A reader writes:
I thought you might be amused by an event I recently attended here at the Univ. of Chicago. I'm gay ... I recently went to a gay student meeting where a new student center was being discussed. The U. of C. is building a new and expensive minority center, for blacks, gays, latinos (the most expensive construction per square foot on campus, we were told, even after including the advanced nuclear research facilities we have).
The meeting, thrown by a university bureaucrat, and apparently the nth meeting on this subject, was at first obscure to me as to its purpose because the language was so indirect, pc, and esoteric. Eventually it came out: the blacks don't want the gays in the same building with them...
It took fifty minutes for the word "homophobia" to be raised in connection with "persons of color."
An uncomfortable pause.
Then an immediate backtrack: perhaps it's only that a few individuals failed to see how their actions could be perceived to be homophobic. There was also some unpleasant ruminations as to why the black student association did not raise objections until after the project and funding had been approved. Could it be that they calculated they'd be more likely to win approval for the project that way--but that they never had any intention of sharing the building? (gasp). No, it couldn't be.

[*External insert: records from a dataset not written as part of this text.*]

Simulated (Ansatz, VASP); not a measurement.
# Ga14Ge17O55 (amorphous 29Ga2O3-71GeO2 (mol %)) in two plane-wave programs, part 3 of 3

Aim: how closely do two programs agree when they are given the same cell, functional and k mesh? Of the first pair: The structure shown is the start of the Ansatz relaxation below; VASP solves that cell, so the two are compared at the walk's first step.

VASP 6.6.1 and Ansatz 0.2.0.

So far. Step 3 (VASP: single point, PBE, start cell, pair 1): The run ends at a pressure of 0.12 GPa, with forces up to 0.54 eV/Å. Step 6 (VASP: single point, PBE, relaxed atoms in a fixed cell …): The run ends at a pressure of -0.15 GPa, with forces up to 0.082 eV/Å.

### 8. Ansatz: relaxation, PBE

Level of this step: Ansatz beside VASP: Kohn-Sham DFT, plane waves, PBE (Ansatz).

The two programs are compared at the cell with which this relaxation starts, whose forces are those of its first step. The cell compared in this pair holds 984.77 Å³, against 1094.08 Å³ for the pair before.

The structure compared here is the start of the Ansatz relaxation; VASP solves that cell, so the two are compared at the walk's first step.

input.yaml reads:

Long disquisitions on the difficulties of being black, and how what is making them uncomfortable is losing their safe space--with their people, people of color: sharing it with queers is not the issue, but once again not having a safe space (i.e. it's not that you're gay, but that you're a cracker).
Some unpleasant discussion of floor plans followed: But we'd be confined to the third floor--wouldn't they be okay with that? (Apparently not.)
Somehow this hasn't made it into the press, and as the bureaucrat said, this is "not one of those issues that would be helped by a vote."
Also, one has to have some respect for the virtues of the bureaucrat in steering through this minefield. At one point he said, people of the two communities need to talk with one another, and of course there are a wide variety of views in each group, it's not monolithic, and there are many who belong to both communities, and he looked around. Unfortunately, there were no persons of color in the room. I think that took some face to pull off.
I wonder when this thing will finally get so ridiculous donors will stop giving money, but South Park hasn't caught up with the donors yet.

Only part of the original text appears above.